This Doesn’t Look Like Peter Pan To Me
Thanks to that Little Hot Topic Hood mess, that Beastly piece of shit and the dozens of Snow White “reboots,” Hollywood’s latest game is taking literary characters and turning them out for the Twihards to gnaw on before the next installment of Bella Bites Her Lip comes out. And now they’re going after Peter Pan! Somebody stand behind Sandy Duncan before the ho faints.
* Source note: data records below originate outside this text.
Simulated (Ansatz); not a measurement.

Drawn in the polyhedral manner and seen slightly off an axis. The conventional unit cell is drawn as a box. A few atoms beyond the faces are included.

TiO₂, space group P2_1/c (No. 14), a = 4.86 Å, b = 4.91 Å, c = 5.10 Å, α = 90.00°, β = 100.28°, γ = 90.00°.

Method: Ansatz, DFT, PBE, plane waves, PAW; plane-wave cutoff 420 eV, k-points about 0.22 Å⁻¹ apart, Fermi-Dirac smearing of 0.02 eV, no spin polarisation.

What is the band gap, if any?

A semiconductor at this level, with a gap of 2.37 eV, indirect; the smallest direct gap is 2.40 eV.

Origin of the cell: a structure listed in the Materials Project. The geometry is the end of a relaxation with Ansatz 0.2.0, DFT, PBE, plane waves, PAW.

The Hollywood Reporter says that Channing Tatum, producer Joe Roth and screenwriter Billy Ray are peddling a pitch called Pan (or Peter Pan Begins) to various studios. There’s not many details about the project, but judging by the title it’s safe to say that this is about Peter Pan’s time in the womb or something. THR doesn’t know which character Carol O’Neal is planning on playing.
Now, if this shit was a sequel to Peter Pan (starring Carol O’Neal in the title role) and started right after the forever boy discovers Internet porn and springs quickly out of puberty into manhood, I’d be all about it. It could follow Peter Pan as he makes up for lost times by fucking his way through Neverland. HO SHIT, Pan style. He’d use pixie dust lube of course and they could call it Peener Pan. But since this is Peter Pan BEGINS (followed by The Green Pan and The Green Pan Rises), it doesn’t seem likely that this will be making its way into my Fandango cart.